What's Cooking Email Newsletter – November 2009
Welcome to the latest edition of What's Cooking! When we started writing this newsletter a week ago, it was all about summer being just around the corner, and showcasing some of the fantastic summer entertaining and kitchen gardening titles which have arrived recently.
However over the past week, a new phenomenon has swept through the store and she's called Julia!
Julia Child that is….
A whole new generation appears to have fallen under the spell of Julia Child. We shall call it "the Julie & Julia effect". The film is a delight, in no small part due to Meryl Streep's portrayal of Julia Child. However, her books remain as relevant and usable as they ever were.
Mastering the Art of French Cooking (soft cover)
This is the classic cookbook, in its entirety - all 524 recipes. Mastering the Art of French Cooking is for both seasoned cooks and beginners who love good food and long to reproduce at home the savory delights of the classic cuisine, from the historic Gallic masterpieces to the seemingly artless perfection of a dish of spring-green peas. This beautiful book, with more than 100 instructive illustrations, leads the cook from the buying and handling of raw ingredients, through each essential step of a recipe, to the final creation of a delicate confection. The focus is on key recipes that form the backbone of French cookery and lend themselves to an infinite number of elaborations, bound to increase anyone's culinary repertoire. The techniques learned here can be applied to recipes in all other French cookbooks, making them infinitely more usable.
My Life in France-
When Julia Child arrived in Paris in 1948, a 'six-foot-two-inch, thirty-six-year-old, rather loud and unserious Californian', she spoke barely a few words of French, and didn't know the first thing about cooking. 'What's a shallot?' she asked her husband Paul, as they waited for their sole meuniere during their very first lunch in France, which she was to describe later as 'the most exciting meal of my life'. As she fell in love with French culture, buying food at local markets, sampling the local bistros and taking classes at the Cordon Bleu, her life began to change forever, and we follow her extraordinary transformation from kitchen ingenue to internationally renowned (and internationally loved) expert in French cuisine. Bursting with Child's adventurous and humorous spirit, "My Life in France" captures post-war Paris with wonderful vividness and charm.
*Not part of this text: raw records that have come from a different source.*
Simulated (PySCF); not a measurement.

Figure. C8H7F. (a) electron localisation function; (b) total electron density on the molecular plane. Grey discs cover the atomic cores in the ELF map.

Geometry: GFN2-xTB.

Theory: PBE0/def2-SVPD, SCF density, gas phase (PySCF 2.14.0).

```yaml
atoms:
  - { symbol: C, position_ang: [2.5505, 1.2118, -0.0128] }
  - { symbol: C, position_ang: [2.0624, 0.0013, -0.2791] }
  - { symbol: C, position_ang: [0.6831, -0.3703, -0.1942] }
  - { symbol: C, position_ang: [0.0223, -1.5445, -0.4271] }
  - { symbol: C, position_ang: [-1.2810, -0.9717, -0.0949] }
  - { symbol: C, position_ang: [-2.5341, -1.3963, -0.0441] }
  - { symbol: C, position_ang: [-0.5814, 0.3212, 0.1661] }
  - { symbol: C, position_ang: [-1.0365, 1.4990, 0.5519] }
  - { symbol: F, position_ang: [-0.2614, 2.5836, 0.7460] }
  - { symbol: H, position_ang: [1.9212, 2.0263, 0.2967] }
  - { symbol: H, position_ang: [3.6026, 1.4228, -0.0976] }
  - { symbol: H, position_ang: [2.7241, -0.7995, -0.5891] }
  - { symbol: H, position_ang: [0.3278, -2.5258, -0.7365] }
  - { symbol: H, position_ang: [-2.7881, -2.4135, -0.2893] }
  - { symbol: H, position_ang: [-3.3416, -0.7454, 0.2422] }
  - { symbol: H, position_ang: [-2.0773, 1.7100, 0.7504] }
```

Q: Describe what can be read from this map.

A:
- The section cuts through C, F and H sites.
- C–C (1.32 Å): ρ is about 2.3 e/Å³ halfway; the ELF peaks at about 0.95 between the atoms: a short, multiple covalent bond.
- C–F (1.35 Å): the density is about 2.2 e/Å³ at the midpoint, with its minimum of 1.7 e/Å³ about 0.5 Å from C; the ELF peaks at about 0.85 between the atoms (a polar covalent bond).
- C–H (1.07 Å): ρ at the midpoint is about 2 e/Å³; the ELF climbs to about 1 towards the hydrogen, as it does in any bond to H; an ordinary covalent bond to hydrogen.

Mastering the Art of French Cooking Vol I & II (hardback boxed edition) -
With the 1961 release of Mastering the Art of French Cooking, Julia Child, Simone Beck, and Louisette Bertholle, began a virtual revolution in American cookery. In the years that passed, their book found its way into almost 700,000 households, and Julia Child began her French Chef programs broadcast by Public Television, a whole generation was inspired to new standards of culinary accomplishment. The classic Volume One, acknowledged to be one of the great cookbooks of our time, was joined by its sequel in 1970 -- a new collection of recipes from the country kitchens and haute cuisine of France, carefully chosen and adapted by Julia Child and Simone Beck, and designed both to enlarge the repertoire and bring the reader to a new level of mastering the art of French cooking. A gift-boxed set of these classics on French cooking in the hardcover version.
The Tenth Muse - My Life in Food -
Living in Paris after World War II, Judith Jones broke free of the bland American food she had been raised on and reveled in everyday French culinary delights. On returning to the States-hoping to bring some joie de cuisine to America-she published Julia Child's Mastering the Art of French Cooking. The rest is publishing and gastronomic history. A new world now opened up to Jones: discovering, with her husband, Evan, the delights of American food; working with the tireless Julia; absorbing the wisdom of James Beard; understanding food as memory through the writings of Claudia Roden and Madhur Jaffrey; demystifying the techniques of Chinese cookery with Irene Kuo; absorbing the Italian way through the warmth of Lidia Bastianich; and working with Edna Lewis, Marion Cunningham, Joan Nathan, and other groundbreaking cooks. Jones considers matters of taste (can it be acquired?). She discusses the vagaries of vegetable gardening in the Northeast Kingdom of Vermont and the joys of foraging in the woods and meadows. And she writes about M.F.K. Fisher: as mentor, friend, and the source of luminous insight into the arts of eating, living, and aging. Embellished with fifty recipes-each with its own story and special tips-this is an absolutely charming memoir by a woman who was present at the creation of the American food revolution and played a seminal role in shaping it.